3.) A senior academic that has closely worked with various Indic language communities in the past said that she’s sceptical about anything titled “universal”. “Nothing is universal. Unless properly thought out. UCoC will seem like a western imposition of western norms in other communities.” She insisted that communities need to be in control of guidelines and that it should reflect communities’ specific struggles. Guidelines should be broad and communities should have the flexibility to formulate specific rules from them. She also added, “Enlarge the idea of community. Community cannot just be people that regularly keep contributing to Wikipedia. If we continue only talking to them, then we will be reinforcing the status quo. We need to follow-up with people that have quit editing Wikipedia. Why have they quit? Policies should emerge from these experiences.”
4.) A senior person in the gender gap movement within Wikipedia in India had some doubts regarding the implementation of UCoC. “If there is UCoC, who is going to implement it? If most of the staff or community members are men, who will handle sexual harassment complaints?” She also asked, “If after UCoC is introduced, will the Trust and Safety team take suo-moto complaints? Or will they wait for the complainant to file complaints?” She insisted that UCoC should have a clear redressal mechanism. “What do you do when there is non compliance and when there is no compliance? How are you going to implement this on a community level?” She also said that UCoC should have a higher level of abstraction where cultural differences could be factored in. “For instance, hugging is not encouraged in some cultures. But in some cultures, not responding to hugs will be considered rude.” She also narrated an incident where a male Wikipedian doxxed her details on pages administered by WMF exclusively. “And even then there was no punitive action against them. A notice was taken against him only after “a lot of effort” from the complainants.” She also shared another incident of harassment that she experienced during a prominent Wiki event. Somebody took a picture of them without her consent and put it up on Wiki Commons. She was identified by name. She filed an official complaint with Wiki Commons admins. But they responded that “consent is not necessary”. They finally deleted the photo not because of violation of consent but because they accepted her argument that her photo had no encyclopaedic value.”
5.) Another woman who contributes to English Wikipedia had a comment about misrepresentation. “Once someone had received a grant for a WMF project and they had listed a museum as a beneficiary. When in actuality they had not received an official go-ahead from the museum. So I did not know where to complain. Issue was misrepresentation. A person who has got a Wikimedia Foundation grant should be answerable if questions are raised about the project.”

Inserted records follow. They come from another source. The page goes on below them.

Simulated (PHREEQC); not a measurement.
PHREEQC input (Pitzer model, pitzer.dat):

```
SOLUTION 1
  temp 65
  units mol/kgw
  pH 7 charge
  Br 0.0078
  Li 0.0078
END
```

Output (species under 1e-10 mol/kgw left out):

6.) Another relatively new Indic language Wikimedian shared their experience as well. They started a group in their college that largely consists of women. They shared an incident of a user who was leading a group of about 15 people teaching them how to use Wikisource. Despite putting up a notice on their project saying that they were working with newcomers and that there would be mistakes, they faced interference from a community member, who was irritated and annoyed with the mistakes. The participating user said actions like this dissuade participation of new editors. The user also pointed out that there is less participation of female editors in community events.
7.) One editor refers to the older (founding members) of a particular Indian language Wikipedia as the ‘community’. The user does not consider themselves a part of the community even though they actively edit because there is a general understanding in the community that only very old members constitute a community and not the new ones. The user said that many editors do not have any idea about whom to complain and what process to follow if they have any problem. The user said that they did not know about UCoC and would welcome awareness initiatives about the same.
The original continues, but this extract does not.